Well…it is Day Six of the Spring Marathon Training Season and I am feeling overwhelmed, unworthy, frustrated and anxious – which puts me right about where I thought I would be!
Why am I feeling this way? Well, for starters I cut my very first training run of the season short (by three miles!) I also completely blew-off my Tuesday night training run “Why, yes! I would MUCH rather eat soft pretzels, drink beer and watch my kids do the Chicken Dance at the Hofbrauhaus than run five miles in 20-degree weather.”
But it’s more than that… marathon training is hard, and I don’t mean physically hard. I mean mentally, logistically and emotionally hard. And then you add spouses and children in to them mix & forget about it…
I cannot tell you how many girlfriends I have heard say some form of the following statement to me, “I really want to train to run a marathon, but I just can’t do it with the kids right now. It’s too much.”
As a wife and mother myself, I empathize with these friends. I remember my first training season. And how nobody told me that unspoken aspect of the marathon… it will take a toll on your relationships.
And how could it not? Long runs every Saturday mean that once you get up into longer mileage, you’ll be away from home somewhere between four and six hours (depending on mileage, pace and how far away from home you’re running.) For me, I drive about thirty miles one way to run, I’m in one of the slowest pace groups, and I like to get in that last twenty-two mile training run that some runners skip. So, on the last long run I’ll leave my house around 5:30 in the morning and I won’t get home until around noon. At which point my husband will be ready to get out of the house alone…but all I will want to do is take an ice bath (which I’ll blog about later) and take a nap. By the time I feel like a normal human again, it’s 5:30 in the evening and my entire day has been consumed by running. And this isn’t a one-time deal. It rolls into weeknight training runs, cross-training sessions at the gym, late-night yoga classes…all while trying to juggle work, kids, housework – and don’t forget about that person you’re suppose to love, honor and cherish.

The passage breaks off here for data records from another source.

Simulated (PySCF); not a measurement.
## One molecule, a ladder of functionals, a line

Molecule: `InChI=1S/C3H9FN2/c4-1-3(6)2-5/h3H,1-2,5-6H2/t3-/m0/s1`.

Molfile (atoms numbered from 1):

But the feminist inside of me (she’s not a full-grown feminist…more like a child-size feminist, but she’s still there) wants to take these friends by the shoulders and shake them! I want to yell at them, “You cannot put your own life on hold! You have the right to run a marathon if you want to…especially when you have a perfectly able-bodied husband at home who equally agreed to – and participated in – the creation of said children!”
But, like I said above, training to run a marathon is more of a mental test than a physical battle & if a person isn’t committed 110 percent to making it happen, then they won’t make it happen…so I save my breath. (I’ll need it out on the road, anyway.)
But for my fellow mommies who have made the decision to train for a marathon, here are a few pieces of advice that I’ve learned along the way.
1) Know going into this process that it will be mentally and emotionally difficult! And, be okay with that fact. You will have to change your training schedule to make it to school recitals, and work meetings and evening dinners with your family at the Hofbrauhaus… and that’s okay! I would never… I will never put anything before my family! But that doesn’t mean I can’t run a marathon. It just means my training schedule won’t look like everyone else’s.
2) Throw your training schedule in the garbage…but take a picture on your phone before you do. Use your training schedule as a guide to lead you through this process, but know that you can veer off the schedule and jump back on whenever it works for you. DO NOT LIVE AND DIE BY THE SCHEDULE!!!! I ran my second marathon faster than my first, and I trained through an injury logging way fewer miles than I did the first time.
3) Do not EVER under any circumstances feel guilty about what you are doing! Yes, you are missing Saturday mornings with your family for a few months…But trust me, your children will learn more about dedication, hard-work and perseverance by watching you over the next four months than they would sitting on the couch with you watching cartoons or folding laundry or whatever other mundane tasks you’d be doing.
4) And your spouse… This will be a voyage for them too. Be understanding of their feelings. Hear them when they are frustrated. Tell them how much you appreciate their support. And know, even when they are telling you that, “They don’t ever want you to do this again!!!!” that they will be smiling bigger than anyone else when you cross that finish line!
5) Don’t be so hard on yourself! (I know, I’m one to talk considering I just told you how I’m feeling overwhelmed, exhausted and unworthy today…) But I know that is only how I’m feeling right now…And I know that I am really strong and that I can one-hundred-percent do this!!! And I know I won’t be at every long run, and I know I won’t cross-train nearly as much as I should…But I will finish this race – in my own way and on my own schedule! And you will too!!!!